The country's biggest dairy company, Fonterra, has hit its farmer suppliers with a double whammy.
It has lowered its forecast milk payout for the current season by a further 10 cents per kilo of milk solids, bringing it down to $4.40 a kilo, with a dividend of 20 to 30 cents per share on top of that.
It has also announced an opening milk price for the new season, starting in June, of $5.25 a kilo, well below the current season's opening price of $7.
The latest drop in this season's payout forecast comes only a month after it reduced the price from $4.70 to $4.50, driven by the continuing decline in international dairy prices.
If the latest price adjustment turns out to be the final figure for the season, it means farmers supplying Fonterra will be getting not much more than half of what they got in the 2013/14 season, when Fonterra paid out a record $8.40 a kilo for its milk.
The co-operative will confirm the final price for the 2014/15 season later this year.
Fonterra chairman John Wilson said the revised forecast reflected the reality that global commodity prices had not increased as expected.
"World markets are over-supplied with dairy commodities after farmers globally increased production in response to the very good prices paid 12-18 months ago," he said in a statement announcing the changes this morning.
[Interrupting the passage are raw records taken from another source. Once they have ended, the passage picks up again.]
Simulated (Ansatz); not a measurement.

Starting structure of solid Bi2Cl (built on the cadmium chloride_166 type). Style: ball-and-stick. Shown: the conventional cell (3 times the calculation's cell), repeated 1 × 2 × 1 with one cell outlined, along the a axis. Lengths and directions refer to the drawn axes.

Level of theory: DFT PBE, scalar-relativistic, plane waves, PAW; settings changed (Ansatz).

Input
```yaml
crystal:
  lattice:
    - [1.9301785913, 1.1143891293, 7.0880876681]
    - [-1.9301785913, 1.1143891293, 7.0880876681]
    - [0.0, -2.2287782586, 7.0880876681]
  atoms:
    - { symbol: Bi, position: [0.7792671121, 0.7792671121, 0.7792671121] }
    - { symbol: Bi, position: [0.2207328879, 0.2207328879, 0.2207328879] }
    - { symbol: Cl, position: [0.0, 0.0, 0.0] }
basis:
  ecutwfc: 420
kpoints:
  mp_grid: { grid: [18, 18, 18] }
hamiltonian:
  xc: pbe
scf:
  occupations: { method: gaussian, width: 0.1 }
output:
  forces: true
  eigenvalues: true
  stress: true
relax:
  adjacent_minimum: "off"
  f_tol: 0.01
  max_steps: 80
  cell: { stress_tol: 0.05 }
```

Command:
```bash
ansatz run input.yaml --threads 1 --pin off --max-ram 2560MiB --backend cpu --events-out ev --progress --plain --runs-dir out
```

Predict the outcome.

"This supply imbalance has heightened due to continuing good growing conditions in most dairy producing regions."
He said the opening $5.25 milk price forecast for the next year was based on Fonterra's best view of long-term global dairy supply and demand.
"We can expect prices to recover going forward, and to see a rebalancing of supply and demand over the season," he said.
"However it is more difficult this early in the season to determine exactly when this recovery will lead to a sustained price improvement."
Fonterra Chief Executive Theo Spierings said prices could fall further.
"The real concern for me is key importing regions like China, Russia, Middle East, Africa - when are they really back into the markets?
"So it's more of an amount issue than a supply issue in my opinion."
He said he was still confident about the long term prospects for the dairy sector.
Federated Farmers national dairy chair Andrew Hoggard, who is a Fonterra supplier in Manawatu, said the further drop in the current season's payout would come as a surprise for most farmers, although the opening forecast for next season was in line with most people's expectations.
He said it meant the monthly advance payments to farmers for the new season would start at about $3.60 a kilo and wouldn't top $4 until February next year.
He said that was going to mean a second successive season of extremely tight cash flows for farmers.
Some were already running at a loss at this season and would have to take on extra short-term borrowing to get them through the next year.
North Canterbury dairy farmer Cameron Henderson said the reduced milk payout forecast could cost farm labourers their jobs.
Mr Henderson who farms at Oxford says spouses and children will end up in the dairy sheds as farmers look to soften the impact of the drop.
"The cheapest labour you can find is generally family and so it could affect the employment of farm staff around the country with farmers perhaps delaying recruiting staff until later in the spring to save on cost or later in the winter."